PHUKET: Thailand is bidding to become the official global hub of the rubber industry, and believes that with cooperation from other Asean countries it can drive the growth of the industry worldwide.
The bid was launched at the three-day Asean Rubber Conference held recently at the Hilton Phuket Arcadia Resort and Spa, which also heard some controversial proposals for the future of the rubber industry when the Asean Economic Community (AEC) comes into being in 2015.
The conference brought together delegates from the 10 Asean member-countries and the world’s main rubber buyers – China, Japan, and India.
Thailand’s claim to be the hub of the industry is backed up by the fact that it is the world’s number one rubber producer, with an annual output of 3.1 million tons, of which as much as 78 per cent is exported. Less than 12 per cent is used for value-added production in Thailand, while 10 per cent goes into a government stockpile.
At the opening of the conference, Yuttapong Charasatien, deputy minister of Agriculture and Cooperatives told delegates, “We are encouraging government departments to use more products made from rubber, and we will ask for cooperation among Asean rubber producers to study the likely effects of the creation of the AEC, the benefits, and any adjustments that need to be made.
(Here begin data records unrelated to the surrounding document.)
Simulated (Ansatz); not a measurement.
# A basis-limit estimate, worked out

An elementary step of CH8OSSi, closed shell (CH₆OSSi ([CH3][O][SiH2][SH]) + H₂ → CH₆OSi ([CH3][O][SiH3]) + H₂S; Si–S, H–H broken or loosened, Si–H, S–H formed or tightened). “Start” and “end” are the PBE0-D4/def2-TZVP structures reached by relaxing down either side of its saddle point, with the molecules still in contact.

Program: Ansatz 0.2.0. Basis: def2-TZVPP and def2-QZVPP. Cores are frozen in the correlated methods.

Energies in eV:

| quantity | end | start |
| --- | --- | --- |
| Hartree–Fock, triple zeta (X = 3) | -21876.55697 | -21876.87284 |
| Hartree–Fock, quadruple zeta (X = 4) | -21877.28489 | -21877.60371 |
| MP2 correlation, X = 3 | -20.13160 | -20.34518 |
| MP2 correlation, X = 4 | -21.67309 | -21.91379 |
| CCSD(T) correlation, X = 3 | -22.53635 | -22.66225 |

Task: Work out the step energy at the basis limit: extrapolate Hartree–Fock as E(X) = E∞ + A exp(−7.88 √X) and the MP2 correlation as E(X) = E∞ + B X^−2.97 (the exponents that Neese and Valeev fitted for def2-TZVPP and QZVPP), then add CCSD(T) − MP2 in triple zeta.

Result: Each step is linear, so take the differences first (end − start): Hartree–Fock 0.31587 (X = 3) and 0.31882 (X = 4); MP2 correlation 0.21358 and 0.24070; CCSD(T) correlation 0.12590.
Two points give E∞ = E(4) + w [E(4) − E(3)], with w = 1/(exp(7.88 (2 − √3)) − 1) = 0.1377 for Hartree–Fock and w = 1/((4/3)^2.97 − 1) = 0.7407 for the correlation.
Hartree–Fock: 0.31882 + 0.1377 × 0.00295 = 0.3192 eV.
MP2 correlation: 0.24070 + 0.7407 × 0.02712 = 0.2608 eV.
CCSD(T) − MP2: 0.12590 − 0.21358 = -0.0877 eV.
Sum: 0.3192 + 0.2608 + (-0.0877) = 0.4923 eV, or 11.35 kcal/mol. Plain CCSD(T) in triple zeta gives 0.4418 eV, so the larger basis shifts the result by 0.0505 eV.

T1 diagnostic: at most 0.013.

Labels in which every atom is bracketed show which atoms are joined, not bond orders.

“This year, we expect that the price of rubber will rise continuously, thanks to the government’s First-Car policy and the improvement in the world economy generally, added to which, the government has a policy to support domestic rubber and to add value to raw rubber.”
He added that if the government can formulate a policy of building rubberised asphalt roads, and can support the industry in other ways, this could help to stabilise rubber prices, which fluctuate wildly.
Dr Pongsak Kerdvongbundit, honorary president of the Thai Rubber Association and director of Thailand’s biggest rubber trader, Von Bundit Co – which is based in Phuket – called for closer cooperation between rubber producing countries over prices.
“This conference has received support from rubber producers in Asean countries as well as world producers and buyers,” he noted.
There are two reasons for this, he said. “First, users expect to pay a suitable price [without major fluctuations]. Second, Asean countries at the moment are all competing on price.
“For example, the price of [similar qualities] of rubber grown in Thailand is about B10 different from the Indonesian price. It is unnecessary to sell rubber at different prices.”
On the positive side, he said, if Thailand could demonstrate that rubberised roads can be built effectively using rubber direct from plantations rather than from used tyres, “Malaysia and Indonesia have told us they will both follow suit. This will increase demand for rubber worldwide and will create a long-lasting price for rubber.
He also noted that tyre-maker Bridgestone plans to build an aircraft tyre plant in Thailand and that “other companies will begin producing premium car tyres in Thailand.”
However, the manager of another major Phuket rubber company, told The Phuket News that any attempt to fix prices across Southeast Asia would fail.
“Thailand, Malaysia and Indonesia have been doing this since last October. The main factor in rubber prices is the world economy. Turnover has dropped, because the Chinese economy is slowing.
“If the demand is not there, we can’t sell. How can we set prices so that they are similar in every country [in Asean]? The currencies are different, the production costs are different, the costs of living are different, and the quality of the rubber varies from one country to another.
What he would like to see, in order to make Thai rubber more competitive, is lower taxes.
The Thai government currently levies a sliding-rate tax on exports of rubber. Currently, with rubber export prices low, the rate is B0.9 per kilo. But when the sale price rises above B100 a kilo, the government takes B5 a kilo.
The manager says this is too high, especially when compared with neighbouring Malaysia, where the maximum rate is equivalent to B1.4 per kilo – which used to be the maximum rate in Thailand until the government bumped up rates in October 2010.
He also argues that the higher the rate of tax, the more vulnerable the system is to corruption.
In an attempt to shore up rubber prices, the government buys 10 per cent of all rubber produced in Thailand and stockpiles it. Yet despite this, world rubber prices are now about B70 a kilo for rubber sheet, less than half the price it fetched in February 2011.
The manager said he felt the government should, instead, be concentrating on reducing exports of raw rubber by promoting the making of value-added products in Thailand, such as tyres, rubber gloves, hoses, condoms and so on.
He believes that 30 to 40 per cent of rubber produced in Thailand should be used to this end, compared with the current 12 per cent.
The manager also poured cold water on the idea of using natural rubber mixed in with asphalt to make rubberised roads.
“It’s not going to happen. There is no credible research into mixing latex with asphalt and even if it could be done the price of building roads with it would be higher than conventional asphalt, and we cannot predict how the roads will perform in the long term.”